Welcome to the 100th day of the Richmond Read-along! This will be the last of our daily Read-alongs; we hope you enjoyed reading them as much as we enjoyed producing them.

To celebrate, today we are reading a poem from Alexander Pope. One of the most famous English poets, Pope is also one of the most illustrious residents of our Borough, having spent much of his adult life in Twickenham. He is buried in Twickenham and although the villa he lived in was demolished, his beloved grotto is currently being restored and regularly opens for visitors.

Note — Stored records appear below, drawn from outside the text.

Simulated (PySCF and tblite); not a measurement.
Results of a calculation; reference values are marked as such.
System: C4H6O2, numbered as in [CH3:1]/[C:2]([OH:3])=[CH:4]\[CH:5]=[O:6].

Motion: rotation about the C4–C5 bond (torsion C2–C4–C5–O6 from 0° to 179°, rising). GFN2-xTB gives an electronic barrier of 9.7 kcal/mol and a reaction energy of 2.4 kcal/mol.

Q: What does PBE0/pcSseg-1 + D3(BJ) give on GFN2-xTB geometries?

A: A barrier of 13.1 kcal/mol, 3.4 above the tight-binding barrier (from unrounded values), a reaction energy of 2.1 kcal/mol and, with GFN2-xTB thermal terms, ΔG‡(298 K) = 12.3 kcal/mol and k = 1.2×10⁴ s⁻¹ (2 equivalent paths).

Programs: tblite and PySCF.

Pope was predominantly a satirist; his best known poem, “The Rape of the Lock,” was a satire of epic poems. He never shied away from a fight, and many of his great poems are in response to critics, as Pope was fond of conducting his many public feuds in lengthy verse. His opinionated nature was not limited to personal arguments, as he also wrote on literary criticism, architecture, and ethics. He was so fond of trading barbs that for a while he reportedly took to carrying pistols while walking his dogs, lest one of his many targets appear to take a more direct form of revenge.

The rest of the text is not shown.